The Labour leader will unveil his party’s policy programme later this week after the document was agreed by a gathering of senior party figures over the weekend. Unite union leader, one of the Labour power brokers, claimed the manifesto “gives hope to our kids, hope to people who are struggling, hope to workers”.
Reports yesterday said policy in the Labour manifesto will include:
- A ‘windfall tax’ on oil companies that could lead to hike in fuel duties;
- A ‘Right to Food Act’ designed to set prices for some foods that risks distorting the consumer market;
- Scrapping ‘opt-outs’ for the EU Working Time Directive to ban anyone from working for more than 48 hours a week;
- A new Cabinet Minister for Women and new laws to make misogyny a hate crime;
- Sweeping nationalisation programme of the railways, energy firms, water industry, Royal Mail and internet broadband providers;
- Effectively scrapping academies and free schools by putting them back under full local council control;
- A milkshake tax resulting from a massive expansion of the sugar levy.

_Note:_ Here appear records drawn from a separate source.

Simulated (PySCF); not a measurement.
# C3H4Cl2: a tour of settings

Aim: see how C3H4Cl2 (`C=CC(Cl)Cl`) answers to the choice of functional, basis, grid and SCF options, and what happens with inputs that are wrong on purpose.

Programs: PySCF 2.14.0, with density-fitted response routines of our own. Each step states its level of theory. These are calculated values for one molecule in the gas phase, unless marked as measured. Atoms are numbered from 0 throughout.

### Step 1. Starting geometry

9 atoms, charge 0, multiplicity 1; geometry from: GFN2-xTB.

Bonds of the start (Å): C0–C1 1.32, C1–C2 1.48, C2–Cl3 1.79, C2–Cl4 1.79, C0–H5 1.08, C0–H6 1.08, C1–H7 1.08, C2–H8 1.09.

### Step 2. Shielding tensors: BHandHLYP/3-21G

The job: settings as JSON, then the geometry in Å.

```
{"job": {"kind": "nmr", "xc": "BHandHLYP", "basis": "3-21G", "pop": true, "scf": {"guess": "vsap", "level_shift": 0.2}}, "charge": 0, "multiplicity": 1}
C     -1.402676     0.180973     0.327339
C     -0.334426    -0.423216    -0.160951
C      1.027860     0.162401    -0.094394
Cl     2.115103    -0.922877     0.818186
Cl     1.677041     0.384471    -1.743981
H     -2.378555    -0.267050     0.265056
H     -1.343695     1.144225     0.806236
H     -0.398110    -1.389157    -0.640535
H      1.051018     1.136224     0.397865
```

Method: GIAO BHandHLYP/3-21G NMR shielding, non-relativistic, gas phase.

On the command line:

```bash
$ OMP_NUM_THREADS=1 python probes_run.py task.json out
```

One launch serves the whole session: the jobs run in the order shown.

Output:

Asked to confirm or deny whether the reported policies will be included in the final document, a Labour spokeswoman said: “Labour’s manifesto is a transformative document that will bring real change to the lives of the many, not the few.
“We will be launching it in full along with our ‘Grey Book’ of costings on Thursday. It will be worth the wait.”
McCluskey, who is Mr Corbyn’s biggest cheerleader in the trade union movement, described the forthcoming Labour manifesto as “a set of programmes for the twenty first century, a set of programmes that gives hope, a set of programmes that gives hope to our kids, hope to people who are struggling, hope to workers.”
He added: “You’ve only got to read what Labour is offering and I believe that once that happens, millions of people, ordinary working people will flock back to labour, come home to Labour.
“Give your kids a future, give hope something that we can all grab hold of.
“A million homes, the abolition of zero hour contracts, a £10 minimum wage for young people, student debt being lifted off our youth, the offer goes on and on and on.”
Former Tory minister Mark Harper said: “If these latest policies do come to fruition in Labour’s manifesto, then they join state control of the internet, no plan to control immigration and another EU referendum from a party that didn’t like the result of the vote in 2016.
“The simple truth is that no matter what Labour’s manifesto looks like, only a Conservative Government will be able to get Brexit done and invest in our public services.”